ABOUT THIS VIDEO: In the past, I used to get mad when people told me a lame lie. Why? Because I thought it meant THEY believed I was dumb enough to fall for it.
However, I recently stumbled upon a new way to look at this situation. It's not so much about me as it is about the person lying. They aren't thinking far enough ahead to answer the question, "Is this lie good enough for him to believe?" Instead, what they are thinking is, "Okay, he just said something that I can't reply to, so I'm just going to throw out this lame thing and hope he buys it."
I also provide an exercise on how you can begin to implement this in your own life. It involves a black pen, a red pen, and a piece of paper. Write down the lie they told you in black ink. Then, like a teacher, go through it with your red pen and make notes on any part of it that are questionable.
At first this might seem like a lot of work, and it is. After all, who has time in the middle of a conversation to do this? You can't tell the other person, "Wait a minute. I need to write down what you just said and analyze it for BS." So let me just say this is something meant to be used when you are talking through email or text, because that gives you the time to stop and analyze the lie.
However, you CAN use it retroactively after a phone conversation. Let's say someone made a questionable statement while you were on the phone with them. At the time, one of two things could have happened: either you were unable to verbalize how that statement was nonsense, OR you didn't realize it until you thought back on the conversation later. In any event, you can always use this exercise later, then get back to them and say, "Hey, remember when you said XYZ the last time we talked? Well, I just realized that is a lie because of..."

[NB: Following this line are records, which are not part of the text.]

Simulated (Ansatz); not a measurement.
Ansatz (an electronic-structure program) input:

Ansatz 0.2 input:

Obviously, coming back to them after the fact is like those moments when you think of a good retort days after an argument, but sometimes you just have to do what you can. We can't always exercise our wit to the best of our ability when we are put on the spot.
Also, I will say this: over time, you CAN get better at spotting people's BS and calling them out on it WHEN IT HAPPENS. You just have to have faith in yourself. Keep plugging away, and it will come.